Should Parents Only Pay When Their Children Attend?
This week’s question:
The parents in my program want to pay me only when their child is here. Its costing ME to run my program this way. What should I do?Amber
Families in my program pay for the “spot” regardless of their child’s attendance. This enables me to have a predictable budget and cover all the costs associated with running the business.
Most of my costs don’t go down simply because a child is absent. I still must pay the same amount for my mortgage, my utility bills, my licensing requirements, and my insurance policies.
Payroll for my assistants, which takes a large chunk of my budget, must also be paid. Supervision ratios require that with more than 6 children in attendance, there must be an assistant present. That means whether there are 7, 8, or 12 children I still must pay my assistant for the hours she is here. If any children are absent and don’t pay for that day, there’s no way I could afford to have an assistant here at all.
If you go on vacation for a month, you still must pay your mortgage. If you don’t drive your car for two weeks, you still must make your payment. If you go to college and skip classes for a day, you still pay the same tuition. If you don’t watch TV, use your internet, or talk on your phone, your more than likely still paying the same fee each month regardless. Childcare is no different.
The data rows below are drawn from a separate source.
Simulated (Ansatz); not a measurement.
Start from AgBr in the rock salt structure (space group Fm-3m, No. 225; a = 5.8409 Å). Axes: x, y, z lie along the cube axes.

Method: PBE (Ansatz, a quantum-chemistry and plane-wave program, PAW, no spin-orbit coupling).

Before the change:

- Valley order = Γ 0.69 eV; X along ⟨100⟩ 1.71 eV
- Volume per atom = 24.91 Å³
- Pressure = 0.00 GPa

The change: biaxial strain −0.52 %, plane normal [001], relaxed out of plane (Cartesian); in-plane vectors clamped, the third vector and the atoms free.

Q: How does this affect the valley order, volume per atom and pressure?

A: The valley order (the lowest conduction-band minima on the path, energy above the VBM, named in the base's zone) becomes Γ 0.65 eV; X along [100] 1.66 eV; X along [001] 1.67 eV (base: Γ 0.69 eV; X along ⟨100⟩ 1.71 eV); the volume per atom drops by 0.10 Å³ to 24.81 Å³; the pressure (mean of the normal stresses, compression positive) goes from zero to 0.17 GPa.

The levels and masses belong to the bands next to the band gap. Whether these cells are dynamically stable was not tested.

Having a set budget also allows for planning of other costs such as materials and supplies, and even training for yourself. In the end, this helps maintain the quality of your program and is a perk for your families. When families pay for the spot, they are ensuring that they have secured high quality professional care for their child 5 days a week. This helps elevate stress on THEM, knowing their child is in good hands for the short time they are away from them each day. I would encourage you to change your payment policies to be based on spots and not attendance. Be sure to go over this policy when parents enroll and ask if they have any questions then. This will help them to better understand, and less likely to question or challenge the policy later.